PEP239 (Rational Numbers) Reference Implementation and new issues

James J. Besemer jb at cascade-sys.com
Thu Oct 10 00:26:10 EDT 2002


Bengt Richter wrote:

>Why not a way to introduce special rules for a limited scope? E.g., if there
>were a 'scope' keyword that would introduce in indented block where the rules
>would apply, and a dictionary defining rules and hooks. Then you could write
>
>    scope rational_rules:
>        a = b/c         # the '/' operator coerces to rational, let's say
>        blah()          # blah's internal rules would not be affected
>    d = a		# would have to act according to enclosing scope
>
>rational_rules might be {'enter_scope':__enter_rational__,
>                         'leave_scope':__leave_rational__,
>                         'exception_hook': __rational_exception__, ...}
>
>More than one set of rules is conceivable, as a sequence of dictionaries.
>  
>

This is an interesting idea but it strikes me as overly "inventive."  It 
would be a much bigger change to Python than simply adding rationals.  

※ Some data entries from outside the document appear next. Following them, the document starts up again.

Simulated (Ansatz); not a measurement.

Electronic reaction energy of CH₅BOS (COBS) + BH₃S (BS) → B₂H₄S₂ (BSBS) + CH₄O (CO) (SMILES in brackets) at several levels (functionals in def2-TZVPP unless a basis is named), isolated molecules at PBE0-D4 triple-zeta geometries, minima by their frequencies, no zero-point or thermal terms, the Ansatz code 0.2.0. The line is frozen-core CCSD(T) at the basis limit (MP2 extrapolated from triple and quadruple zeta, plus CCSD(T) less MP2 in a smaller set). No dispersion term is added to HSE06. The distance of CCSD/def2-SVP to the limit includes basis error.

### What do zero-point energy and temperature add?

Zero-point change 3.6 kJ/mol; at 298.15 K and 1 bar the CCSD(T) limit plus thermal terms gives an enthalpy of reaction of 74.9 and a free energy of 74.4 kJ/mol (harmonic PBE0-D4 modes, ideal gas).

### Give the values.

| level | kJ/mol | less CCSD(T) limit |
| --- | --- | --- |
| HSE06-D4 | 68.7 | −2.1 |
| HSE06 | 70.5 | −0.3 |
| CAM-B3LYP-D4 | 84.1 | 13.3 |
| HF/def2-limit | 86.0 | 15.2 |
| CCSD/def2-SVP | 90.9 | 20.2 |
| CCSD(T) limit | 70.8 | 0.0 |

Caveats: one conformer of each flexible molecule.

>You could import stuff (e.g., from __future__) or whatever. 
>

If anything as dramatic as changing division to produce rational results 
is introduced I think it should apply globally to the entire module, not 
selectively per scope.

And I don't see any need for "special scope rules".  

In any context where rational numbers already exist, we can define "/" 
to work naturally.  That is any division involving one or more rational 
arguments would product a rational result.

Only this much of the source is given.